When President Bush told the world that abuses at Abu Ghraib prison do not reflect American values, he was right. The best American values, in spirit if not always in practice, respect human life, dignity and the rule of law.

But some of what happened at Abu Ghraib, specifically the sexualized humiliations, may reflect American culture especially in the instance of the naked human pyramid, which is nearly iconographic within the adolescent zeitgeist that spawned our current generation of soldiers.

The images from Abu Ghraib, now irreversibly tattooed on the Arab brain, were every frat-house cliché magnified. The human pyramid, males mooning, masturbation, bags over heads. What we saw, at least in part, was “The Farrelly Brothers Do Baghdad.”

How else to explain the giddy photographs of young soldiers mugging for cameras and giving the thumbs-up sign beside humiliated prisoners, naked and masturbating? Another Farrelly movie, “Dumb and Dumber,” comes to mind.

I don’t want to overstate my case by insisting that the culture made ‘em do it, but we’d be missing a few dots if we didn’t admit that the culture that birthed our young soldiers has dumbed down the definition of human dignity.

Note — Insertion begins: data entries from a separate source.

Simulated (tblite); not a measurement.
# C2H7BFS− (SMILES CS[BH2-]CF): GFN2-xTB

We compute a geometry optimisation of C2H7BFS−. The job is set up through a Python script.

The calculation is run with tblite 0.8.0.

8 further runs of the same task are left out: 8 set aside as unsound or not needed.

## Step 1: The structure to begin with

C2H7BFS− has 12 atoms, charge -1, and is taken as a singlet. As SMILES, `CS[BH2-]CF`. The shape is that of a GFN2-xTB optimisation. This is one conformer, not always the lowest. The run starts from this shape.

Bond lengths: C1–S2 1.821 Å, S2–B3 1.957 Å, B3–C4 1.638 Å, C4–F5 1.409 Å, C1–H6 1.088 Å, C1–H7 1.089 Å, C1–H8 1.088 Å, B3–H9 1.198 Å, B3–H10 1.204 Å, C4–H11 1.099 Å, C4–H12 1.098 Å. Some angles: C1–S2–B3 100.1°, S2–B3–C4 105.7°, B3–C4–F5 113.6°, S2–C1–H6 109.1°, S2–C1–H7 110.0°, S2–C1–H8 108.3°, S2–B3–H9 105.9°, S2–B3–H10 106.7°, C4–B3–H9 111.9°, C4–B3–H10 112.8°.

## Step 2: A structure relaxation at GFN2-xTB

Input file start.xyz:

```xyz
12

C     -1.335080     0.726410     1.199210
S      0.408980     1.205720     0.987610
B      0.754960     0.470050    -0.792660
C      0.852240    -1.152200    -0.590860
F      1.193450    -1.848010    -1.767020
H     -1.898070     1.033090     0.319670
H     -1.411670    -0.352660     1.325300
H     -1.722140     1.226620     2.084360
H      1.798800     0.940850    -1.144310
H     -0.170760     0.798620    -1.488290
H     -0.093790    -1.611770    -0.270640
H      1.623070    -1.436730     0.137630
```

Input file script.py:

The Farrelly Brothers — kings of the gross-out comedy film genre characterized by scatological humor and raunchy sex jokes — are convenient touchstones in the larger discussion about the debasing of American culture. In their side-splitter for the developmentally arrested, “There’s Something About Mary,” the male star gets his genitals stuck in a zipper. Later when he pleasures himself, he misplaces his “issue,” which subsequently becomes hair gel for “Mary.”

Don’t ask.

Such is what has passed for culture for many of the kids now populating our military. My point: There’s not much difference between what those soldiers enacted in Abu Ghraib for digital cameras and 15 seconds of instafame back home and what America’s increasingly debased culture embraces as good harmless fun.

Quickly, I want to draw a clear distinction between the photographs of naked prisoners and other reports of physical torture. There’s no excuse for either — no justification, no exit from a full hearing and appropriate punishment — but there is a difference.

In a 53-page report about Abu Ghraib completed in February, Maj. Gen. Antonio M. Taguba noted that some abuse of detainees went beyond anything we might construe as mere hazing and probably meets most definitions of torture. One excerpt, for example, reads:

“Breaking chemical lights and pouring the phosphoric liquid on detainees; pouring cold water on naked detainees; beating detainees with a broom handle and a chair; threatening male detainees with rape . . . sodomizing a detainee with a chemical light and perhaps a broom stick . . .”

No, it’s not Saddam’s plastic shredder, but these examples clearly violate the Geneva Conventions, that tenuous thread to civilization to which we cling during wartime. Heads should roll, publicly and swiftly.

Meanwhile, the other psychological tortures — the dehumanizing images of naked men forced to perform as sex slaves — have provoked the most outrage in the Arab world where men being naked in front of other men is deeply humiliating. Being forced into the posture of a woman is as bad as it gets.

How did such depravity come to pass? How could our bright and brave young people come to behave so stupidly? While some claim they were merely following orders, surely those orders didn’t include posing for pictures. At the same time they’re displaying for their pictorial diaries, the soldiers seem bereft of historical conscience, unburdened by any awareness of larger — and lethal — contexts into which their frat-house scrapbooks might be placed.

To them, it seems, Abu Ghraib was just another photo op, an after-hours party sans grown-ups to inhibit their jaunty trip through a Hieronymus Bosch garden of perverse delights. Farrelly, farrelly, farrelly, farrelly life is but a dream.

We can’t blame America’s culture entirely, but as we’re trying to change the hearts and minds of others, we might take a closer look at our own. You can’t steep a teabag in sewerage and expect it to taste like Earl Gray.